By Wayka Bartolacelli,  Mon Feb 4 2013, 12:17
I thnk the comment made by one realtor that buyers should overlook all the problems with odors, messes, etc. doesn't address the fact these are the drawbacks that costs the seller money when they get an offer. It doesn't make a good impression on a buyer and he will discount for all the flaws. If we are listing agents and we want to do our job for the seller, we have a responsibility to tell them how a clean and well presented home will get them top dollar. People wash and polish their cars when they sell them, why not a home which is a property worth way more than a car. Also, when a seller shows pride of ownership it just makes the buyer feel good about the home. It's really a win win. If you don't assist the seller, you as an agent are not doing your job. Not every home can be sold with a great staging job, but most people can clean the house and make an effort that way.
By Michelle Bryant,  Tue Feb 5 2013, 17:29
Great article Tara. I am in the market to buy a home in the next 2-4 months. Realtors please do not spray the home with Febreeze or other products - some of us have allergies. I wouldn't make it thru the walk thru if you did this and no matter how much I loved the house - I would have to walk away because I couldn't see it all nor enjoy viewing the home! A pre-listing home inspection should be mandatory these days! I also severely dislike the bad photos of homes on online. My husband and I have seen numerous homes online we thought we'd like to see but some of the photos were so bad that we have taken these ones off our list of homes to travel to view. I can't understand why it is so difficult for agents (many agents, actually) to take good photos. Sellers - take the time to check out the photos your agent posted online - make sure they are clear and show your homes greatest features! A good agent is one willing to go back and also photograph any missing rooms, back yard, basement and possibly do a virtual tour!

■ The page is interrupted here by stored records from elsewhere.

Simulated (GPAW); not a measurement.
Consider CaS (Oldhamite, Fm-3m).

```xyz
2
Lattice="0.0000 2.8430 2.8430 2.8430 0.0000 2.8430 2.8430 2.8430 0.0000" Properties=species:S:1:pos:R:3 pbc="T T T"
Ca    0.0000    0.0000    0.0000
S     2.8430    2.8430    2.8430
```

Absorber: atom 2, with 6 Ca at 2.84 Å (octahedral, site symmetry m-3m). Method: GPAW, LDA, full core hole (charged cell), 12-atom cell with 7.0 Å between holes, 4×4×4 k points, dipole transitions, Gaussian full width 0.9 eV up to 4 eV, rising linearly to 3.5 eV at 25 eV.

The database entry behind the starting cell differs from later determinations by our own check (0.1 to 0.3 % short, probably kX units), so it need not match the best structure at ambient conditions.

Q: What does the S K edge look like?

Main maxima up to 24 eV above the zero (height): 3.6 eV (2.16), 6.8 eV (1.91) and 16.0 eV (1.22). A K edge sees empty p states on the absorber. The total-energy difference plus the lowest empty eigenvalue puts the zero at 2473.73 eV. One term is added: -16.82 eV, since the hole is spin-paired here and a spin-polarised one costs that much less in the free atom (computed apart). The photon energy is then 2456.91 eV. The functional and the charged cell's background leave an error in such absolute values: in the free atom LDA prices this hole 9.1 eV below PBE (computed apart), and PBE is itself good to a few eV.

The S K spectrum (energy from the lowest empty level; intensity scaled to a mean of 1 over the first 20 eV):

By Tiffanyferguson28,  Wed Feb 6 2013, 18:04
~horrable paint colors is a dont,and ugly,or old furniture is a no no as well~
By Anthony_shepherd,  Fri Feb 22 2013, 07:42
@Jo Anna Marresse, just put a scented candle on the curb that should take care of the traffick noise.
By ivoryandcat,  Fri Jun 14 2013, 06:33
I have bought two homes in California and Nevada in the last 10 years, the first as the market was spiraling up (California) the second last year after it bottomed out. I always get what I want for less than asking price and below market value because I look at the bones and not the furniture. I will say that wallpaper makes me happy, It takes a couple of hours to remove myself and saved me thousands of dollars on my final price. Same with 1970's wood paneling. What I don't like is listing pictures of an empty house that only show the corner of a room, that tells me nothing about which room it is or what the layout is, only that it has walls and carpet. Beige paint is boring, neutrals are fine but beige is not the only neutral, it looks dingy and dirty, especially in photos. White or pale grey is better. I also went in to a house once that was a great house but had the worst bug infestation I have ever seen, we had them landing on us as we stood unlocking the front door. They were crawling out from under the foundation, that is a problem that is going to cost someone a lot of money down the road.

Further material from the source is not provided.